The following is written by a gentleman, “whose name,” says the editor of De Bow’s “Review,” “has long been illustrious for the services he has rendered to the South.”
“All of you must be aware of the condition of the class of people I allude to. What progress have they made in the last hundred years, and what is to be their future condition, unless some mode of employment be devised to improve it? A noble race of people! reduced to a condition but little above the wild Indian of the forest, or the European gipsy, without education, and, in many instances, unable to procure the food necessary to develop the natural man. They seem to be the only class of people in our State who are not disposed to emigrate to other countries, while our wealthy and intelligent citizens are leaving us by scores, taking with them the treasures which have been accumulated by mercantile thrift, as well as by the growth of cotton and the consequent exhaustion of the soil.”

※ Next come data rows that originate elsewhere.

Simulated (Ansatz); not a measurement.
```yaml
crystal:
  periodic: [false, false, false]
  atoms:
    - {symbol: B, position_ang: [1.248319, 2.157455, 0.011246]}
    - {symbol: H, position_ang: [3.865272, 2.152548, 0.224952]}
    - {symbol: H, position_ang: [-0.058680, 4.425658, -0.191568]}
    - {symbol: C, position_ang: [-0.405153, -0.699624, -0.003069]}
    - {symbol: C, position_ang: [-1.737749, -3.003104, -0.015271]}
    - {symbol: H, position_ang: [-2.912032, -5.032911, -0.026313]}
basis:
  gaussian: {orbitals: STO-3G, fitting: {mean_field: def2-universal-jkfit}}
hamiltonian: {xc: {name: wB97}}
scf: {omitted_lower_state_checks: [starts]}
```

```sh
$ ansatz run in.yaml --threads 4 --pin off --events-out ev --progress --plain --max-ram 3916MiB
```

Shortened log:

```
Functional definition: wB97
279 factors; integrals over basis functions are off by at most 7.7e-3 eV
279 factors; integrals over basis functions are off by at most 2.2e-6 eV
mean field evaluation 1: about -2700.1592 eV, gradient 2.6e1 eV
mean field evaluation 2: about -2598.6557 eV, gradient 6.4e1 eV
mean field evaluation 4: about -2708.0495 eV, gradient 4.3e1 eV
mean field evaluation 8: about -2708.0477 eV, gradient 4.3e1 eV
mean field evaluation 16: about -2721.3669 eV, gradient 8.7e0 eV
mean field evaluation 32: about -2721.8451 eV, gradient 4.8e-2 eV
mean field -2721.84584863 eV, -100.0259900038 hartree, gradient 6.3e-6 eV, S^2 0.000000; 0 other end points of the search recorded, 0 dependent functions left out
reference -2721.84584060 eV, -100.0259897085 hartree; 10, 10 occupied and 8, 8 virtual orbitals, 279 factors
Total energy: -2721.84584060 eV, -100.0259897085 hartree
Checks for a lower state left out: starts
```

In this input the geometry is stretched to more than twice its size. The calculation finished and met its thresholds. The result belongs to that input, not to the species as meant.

Says Governor Hammond, also of South Carolina, in an address before the South Carolina Institute:—
“According to the best calculations which, in the absence of statistic facts, can be made, it is believed that, of the 300,000 white inhabitants of South Carolina, there are not less than 50,000, whose industry, such as it is, and compensated as it is, is not, in the present condition of things, and does not promise, hereafter, to be, adequate to procure them, honestly, such a support as every white person in this country is and feels himself entitled to.
“Some cannot be said to work at all. They obtain a precarious subsistence by occasional jobs, by hunting, by fishing, sometimes by plundering fields or folds, and, too often, by what is, in its effects, far worse—trading with slaves, and seducing them to plunder for their benefit.”
In another part of the same address, Governor Hammond says, that “$18 or, at the most $19, will cover the whole necessary annual cost of a full supply of wholesome and palatable food, purchased in the market;” meaning, generally, in South Carolina. From a comparison of these two extracts, it will be evident that $19 per annum is high wages for the labour of one-sixth of all the white population of South Carolina—and that one-sixth exclusive of the classes not obliged to labour for their living.
South Carolina affords the fairest example of the tendency of the Southern policy, because it is the oldest cotton State, and because slavery has been longest and most strongly and completely established there. But the same laws are seen in operation leading to the same sure results everywhere. Some carefully compiled statistics of the seaboard district of Georgia will be found in [Appendix (D)], showing the comparative condition of the people in the rich sea-island counties, and those in their rear, the latter consisting in large proportion of poor or worn-out lands. I recapitulate here the more exact of these statistics:—
Population.—A large majority of the whole white population resides within the barren counties, of which the slave population is less than one-fourteenth that of the aggregate slave population of the whole.
Wealth.—The personal estate of the whites of these upper counties is, on an average, less than one-sixth that of the others.
Education.—As the wealthy are independent of public schools, the means of education are scarcely more available for those who are not rich in one than the other, the school-houses being, on an average, ten and a half miles apart in the less populous, thirteen and three-quarters miles apart in the more populous.